It seems like there is a bug in the windows implementation of std::async. Under heavy load (on the order of 1000 threads launched async per second), async tasks are never scheduled and waiting on the returned futures leads to deadlocks. See this piece of code (modified with launch policy deferred instead of async):
BundlingChunk(size_t numberOfInputs, Bundler* parent, ChunkIdType chunkId)
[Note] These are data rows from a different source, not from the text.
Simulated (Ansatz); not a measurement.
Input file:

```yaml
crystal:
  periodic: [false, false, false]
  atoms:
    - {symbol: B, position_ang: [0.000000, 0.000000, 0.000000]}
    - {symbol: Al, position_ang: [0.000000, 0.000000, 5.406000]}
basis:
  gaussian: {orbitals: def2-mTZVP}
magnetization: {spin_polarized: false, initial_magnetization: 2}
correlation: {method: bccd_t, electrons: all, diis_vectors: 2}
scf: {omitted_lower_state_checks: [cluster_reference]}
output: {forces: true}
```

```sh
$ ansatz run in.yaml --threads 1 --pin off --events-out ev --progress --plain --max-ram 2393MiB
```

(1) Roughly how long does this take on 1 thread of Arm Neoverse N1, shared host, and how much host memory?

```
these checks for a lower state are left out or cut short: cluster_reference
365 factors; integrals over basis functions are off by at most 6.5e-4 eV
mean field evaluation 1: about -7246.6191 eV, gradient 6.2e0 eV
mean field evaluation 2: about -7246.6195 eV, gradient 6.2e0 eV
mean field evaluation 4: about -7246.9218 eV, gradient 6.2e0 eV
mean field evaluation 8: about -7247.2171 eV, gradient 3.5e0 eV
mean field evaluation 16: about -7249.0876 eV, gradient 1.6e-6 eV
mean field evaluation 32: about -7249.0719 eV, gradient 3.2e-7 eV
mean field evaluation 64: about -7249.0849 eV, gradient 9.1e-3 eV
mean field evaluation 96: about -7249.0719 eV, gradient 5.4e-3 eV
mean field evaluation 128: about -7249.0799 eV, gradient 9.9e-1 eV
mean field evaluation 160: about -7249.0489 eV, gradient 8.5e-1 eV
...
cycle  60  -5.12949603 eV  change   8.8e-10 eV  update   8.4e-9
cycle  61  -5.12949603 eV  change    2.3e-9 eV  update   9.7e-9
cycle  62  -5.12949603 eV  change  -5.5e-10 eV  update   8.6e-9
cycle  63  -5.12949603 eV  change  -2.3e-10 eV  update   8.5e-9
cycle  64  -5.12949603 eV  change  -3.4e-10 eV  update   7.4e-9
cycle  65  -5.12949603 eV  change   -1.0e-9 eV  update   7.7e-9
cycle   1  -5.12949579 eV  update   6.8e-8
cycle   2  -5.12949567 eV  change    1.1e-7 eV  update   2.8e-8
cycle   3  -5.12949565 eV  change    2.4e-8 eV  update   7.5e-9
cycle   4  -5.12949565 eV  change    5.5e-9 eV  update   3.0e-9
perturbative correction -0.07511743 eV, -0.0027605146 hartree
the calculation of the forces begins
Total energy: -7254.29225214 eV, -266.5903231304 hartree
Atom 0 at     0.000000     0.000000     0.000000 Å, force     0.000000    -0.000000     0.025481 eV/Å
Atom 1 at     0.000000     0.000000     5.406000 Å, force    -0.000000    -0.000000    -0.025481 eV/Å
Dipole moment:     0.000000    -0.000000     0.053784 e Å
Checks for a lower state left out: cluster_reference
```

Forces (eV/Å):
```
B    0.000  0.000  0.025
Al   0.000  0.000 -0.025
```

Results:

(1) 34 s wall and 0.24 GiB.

: m_numberOfInputs(numberOfInputs), m_parent(parent), m_chunkId(chunkId)
{
const BundlerChunkDescription& chunk = m_parent->m_chunks[m_chunkId];
const ChunkInfo& original = chunk.m_original;
auto& deserializers = m_parent->m_deserializers;
// Fetch all chunks in parallel.
std::vector<std::map<ChunkIdType, std::shared_future<ChunkPtr>>> chunks;
chunks.resize(chunk.m_secondaryChunks.size());
static std::atomic<unsigned long long int> chunksInProgress = 0;
for (size_t i = 0; i < chunk.m_secondaryChunks.size(); ++i)
{
for (const auto& c : chunk.m_secondaryChunks[i])
{
const auto chunkCreationLambda = ([this, c, i] {
chunksInProgress++;
ChunkPtr chunk = m_parent->m_weakChunkTable[i][c].lock();
if (chunk) {
chunksInProgress--;
return chunk;
}
chunksInProgress--;
return m_parent->m_deserializers[i]->GetChunk(c);
});
std::future<ChunkPtr> chunkCreateFuture = std::async(std::launch::deferred, chunkCreationLambda);
chunks[i].emplace(c, chunkCreateFuture.share());
}
}
std::vector<SequenceInfo> sequences;
sequences.reserve(original.m_numberOfSequences);
// Creating chunk mapping.
m_parent->m_primaryDeserializer->SequenceInfosForChunk(original.m_id, sequences);
ChunkPtr drivingChunk = chunks.front().find(original.m_id)->second.get();
m_sequenceToSequence.resize(deserializers.size() * sequences.size());
m_innerChunks.resize(deserializers.size() * sequences.size());
for (size_t sequenceIndex = 0; sequenceIndex < sequences.size(); ++sequenceIndex)
{
if (chunk.m_invalid.find(sequenceIndex) != chunk.m_invalid.end())
{
continue;
}
size_t currentIndex = sequenceIndex * deserializers.size();
m_sequenceToSequence[currentIndex] = sequences[sequenceIndex].m_indexInChunk;
m_innerChunks[currentIndex] = drivingChunk;
}
// Creating sequence mapping and requiring underlying chunks.
SequenceInfo s;
for (size_t deserializerIndex = 1; deserializerIndex < deserializers.size(); ++deserializerIndex)
{
auto& chunkTable = m_parent->m_weakChunkTable[deserializerIndex];
for (size_t sequenceIndex = 0; sequenceIndex < sequences.size(); ++sequenceIndex)
{
if (chunk.m_invalid.find(sequenceIndex) != chunk.m_invalid.end())
{
continue;
}
size_t currentIndex = sequenceIndex * deserializers.size() + deserializerIndex;
bool exists = deserializers[deserializerIndex]->GetSequenceInfo(sequences[sequenceIndex], s);
if (!exists)
{
if(m_parent->m_verbosity >= (int)TraceLevel::Warning)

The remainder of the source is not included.